It is with these two companies, said one source, that the heaviest negotiating is taking place.
A source close to the negotiations said although on the surface some of the labor-management negotiators from companies seem to say little to each other “a lot is going on underneath.”
Union negotiators were reportedly surprised during recent talks when management challenged a claim that the union’s counter-proposal would cost only 73 cents.
In a surprise move during recent talks, management presented what is referred to as a “roll up” to challenge a claim that the union’s economic package would cost only 73 cents.
In use, sources say, the “roll up” shows that although a raise apparently amounts to, say, 16 cents, the raise may be more like 17 or 18 cents due to the overtime and machine down time.
Union negotiators were reportedly caught off guard by the term, and claimed that management was using a weighted wage figure, and accused them of inflating the cost of the economic package.
Union spokesmen contacted Wednesday night said that this item was no longer a major obstacle and hinted that the union may be reconsidering the apparent cost of the package.
Some of the larger obstacles, it was said, are non-economic.

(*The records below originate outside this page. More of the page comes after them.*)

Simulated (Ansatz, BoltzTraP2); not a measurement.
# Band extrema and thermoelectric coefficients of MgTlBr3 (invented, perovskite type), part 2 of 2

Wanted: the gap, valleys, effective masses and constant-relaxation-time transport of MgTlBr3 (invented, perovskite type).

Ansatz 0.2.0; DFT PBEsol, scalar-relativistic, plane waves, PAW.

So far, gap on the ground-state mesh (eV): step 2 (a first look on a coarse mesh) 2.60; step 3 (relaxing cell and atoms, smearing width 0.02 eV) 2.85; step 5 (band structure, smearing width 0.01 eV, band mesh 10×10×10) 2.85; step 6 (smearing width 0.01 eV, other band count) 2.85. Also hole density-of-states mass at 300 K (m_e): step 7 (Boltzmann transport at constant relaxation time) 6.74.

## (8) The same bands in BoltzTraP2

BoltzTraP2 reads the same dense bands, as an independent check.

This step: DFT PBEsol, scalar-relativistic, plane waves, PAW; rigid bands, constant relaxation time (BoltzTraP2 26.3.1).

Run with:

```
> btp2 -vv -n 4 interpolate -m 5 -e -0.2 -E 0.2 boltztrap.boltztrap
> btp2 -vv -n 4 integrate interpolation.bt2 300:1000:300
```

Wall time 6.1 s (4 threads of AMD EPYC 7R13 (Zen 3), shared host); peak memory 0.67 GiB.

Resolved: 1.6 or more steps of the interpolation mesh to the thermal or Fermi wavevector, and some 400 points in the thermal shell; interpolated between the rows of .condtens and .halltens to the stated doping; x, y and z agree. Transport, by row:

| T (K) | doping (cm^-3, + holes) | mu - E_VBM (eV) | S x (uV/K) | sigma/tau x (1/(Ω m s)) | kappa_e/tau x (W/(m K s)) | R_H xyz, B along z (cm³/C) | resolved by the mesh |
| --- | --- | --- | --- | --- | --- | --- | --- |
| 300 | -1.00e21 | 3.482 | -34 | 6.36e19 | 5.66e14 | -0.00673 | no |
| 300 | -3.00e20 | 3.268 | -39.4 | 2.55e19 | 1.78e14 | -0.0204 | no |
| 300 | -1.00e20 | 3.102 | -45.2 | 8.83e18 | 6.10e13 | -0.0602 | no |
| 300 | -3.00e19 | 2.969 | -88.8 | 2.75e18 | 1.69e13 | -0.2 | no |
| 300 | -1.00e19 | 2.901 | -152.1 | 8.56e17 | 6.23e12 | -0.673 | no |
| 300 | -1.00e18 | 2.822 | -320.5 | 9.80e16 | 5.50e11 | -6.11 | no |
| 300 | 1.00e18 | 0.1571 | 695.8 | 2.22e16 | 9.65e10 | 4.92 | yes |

One such obstacle is referred to as the “bogie.” A golfing term, it has been applied to the efficiency rating used in at least one company’s plants.
A person who works at a particular job, according to plant employees, is expected to turn out a certain number of articles before he is entitled to full pay.
Assuming no breakdowns on the machine, if an employe does not meet his efficiency rating, he will not receive full pay.